It should be autumn, but the first week of March has been really hot in Melbourne. The tomato season is here in earnest. We had to fence off the vegetable plots to keep the possums away from the tomatoes (yes, they do like cherry tomatoes) and the spinach. To date, the zucchini have been safe. The basil, behind the fence, is thick and lush. The sorrel, planted elsewhere and unfenced, has just been eaten. The lot of it, only a few stalks left. And all the apples have gone. I don’t know whether to blame possums or bats.
If there’s basil, there must be pesto. I’ve decided, over years of making it, that it’s best made in a mortar and pestle, with little garlic. I’ve also measured a handful – 30g of leaves. That provides enough for two or three for a generous serving with potato gnocchi, and might serve four on spaghettini.
This is how I do it: crush a small clove of garlic with some salt in a mortar, then add half a handful of basil leaves. Pound until they start to break down, then add the rest of the leaves. Keep pounding until they form a paste. Add a tablespoon of pine nuts (barely toasted, if you like), and pound until they are part of the paste. Work in a few tablespoons of freshly grated parmesan, and then some extra virgin olive oil. Serve as soon as possible.
I like pesto with gnocchi, and at the moment serve a mixed tomato salad from the garden. No basil, of course, with the salad – sometimes chives, or parsley, sometimes baby cos lettuce leaves.
If the pesto is for six or more people, then I use a food processor. It’s just easier.
Our daily bread



I read somewhere that everyone should make bread at least once. Forget about that. If you want to make good bread, you have to do it often. The more you make bread, the better you become at it because the more you understand about how flour and yeast and water work together, and the way kneading changes the texture. The magic ingredient, I have decided, is time. The longer it takes, the better.

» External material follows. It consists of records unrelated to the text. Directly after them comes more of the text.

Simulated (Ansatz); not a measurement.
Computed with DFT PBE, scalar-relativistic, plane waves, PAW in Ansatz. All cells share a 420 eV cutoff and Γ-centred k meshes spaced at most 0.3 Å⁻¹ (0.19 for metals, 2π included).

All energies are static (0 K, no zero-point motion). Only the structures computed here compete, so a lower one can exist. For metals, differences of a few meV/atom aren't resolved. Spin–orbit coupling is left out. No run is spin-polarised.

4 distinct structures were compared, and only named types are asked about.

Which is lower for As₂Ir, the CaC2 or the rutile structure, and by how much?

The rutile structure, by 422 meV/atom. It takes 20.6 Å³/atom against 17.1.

This is our everyday bread, the loaf I make most often. It developed from a recipe in a book called Secrets of a Jewish Baker, by George Greenstein, published by The Crossing Press, and it was his version of an Italian loaf. It makes one large loaf, about 1200 grams, and it takes the better part of an afternoon or evening. You don't have to be around all the time - a bit of quality interaction at crucial points.
Take two generous cups of bread flour and a scant cup of wholemeal flour. Mix together in a large bowl. Put a dessertspoon of dried yeast (I use Lowan) into two cups of lukewarm water, stir, wait until the yeast dissolves, then add to the flour. Stir well. It will be a thick paste. Cover it with plastic film and leave it alone for at least 40 minutes. It should have doubled in size (at least) and be spongy.
Remove the cover. Add a dessertspoon of salt, a tablespoon of sugar, a tablespoon of oil, and two cups of bread flour. Mix a bit with a wooden spoon, then use the dough hook attachment of a mixer, or a hand-held mixer. I have discovered recently that it works much better than hand-kneading, because it gives a bread with a lighter texture. Machine kneading needs less flour, I think that's the reason. Otherwise, turn the dough out onto a large board and knead it. It will become very sticky, and you will probably need more bread flour. Use a scraper to detach the sticky bits from the board. Work on it for about five minutes, turn your back for a few minutes, then resume. When you have a nice smooth dough, no lumps, and the texture of a child's skin, you've got it.
Wash out the bowl and dry it. Put a small spoonful of oil in it, then place the kneaded dough in the bowl, turning it once or twice so the surface is lightly filmed with oil. Cover it again, and leave it. It doesn't need to be anywhere warm, but it doesn't like draughts. Let it rise again. It should more than double in bulk, which can take an hour or two.
Turn it out on to a floured board, knead it a bit more, then form it into a rectangular shape. I bake it in a bread tin that is 27x12 cms, and about 11 cm tall. Gently sprinkle the top with water, cover, and wait until it rises to the top of the bread tin. Brush the surface with a little milk, sprinkle with sesame seeds. You can make some shallow diagonal slashes on the top of the loaf, if you like.
I'm experimenting with baking. Sometimes I just put the bread into a 180 C oven. Sometimes, if I don't think the bread has risen quite enough, I put it into a 50 C oven, then turn the heat up to 75 C after 15 minutes, and up to 180 C 15 minutes after that. Bake unti golden brown, about 45 minutes. If you're not sure, remove it from the oven, let it cool for a few minutes, and turn it out of the baking tin. If it sounds hollow when you tap it, it's right. If it sounds heavy and it's looking pale, just put it back in the oven - no need for the tin - for five minutes.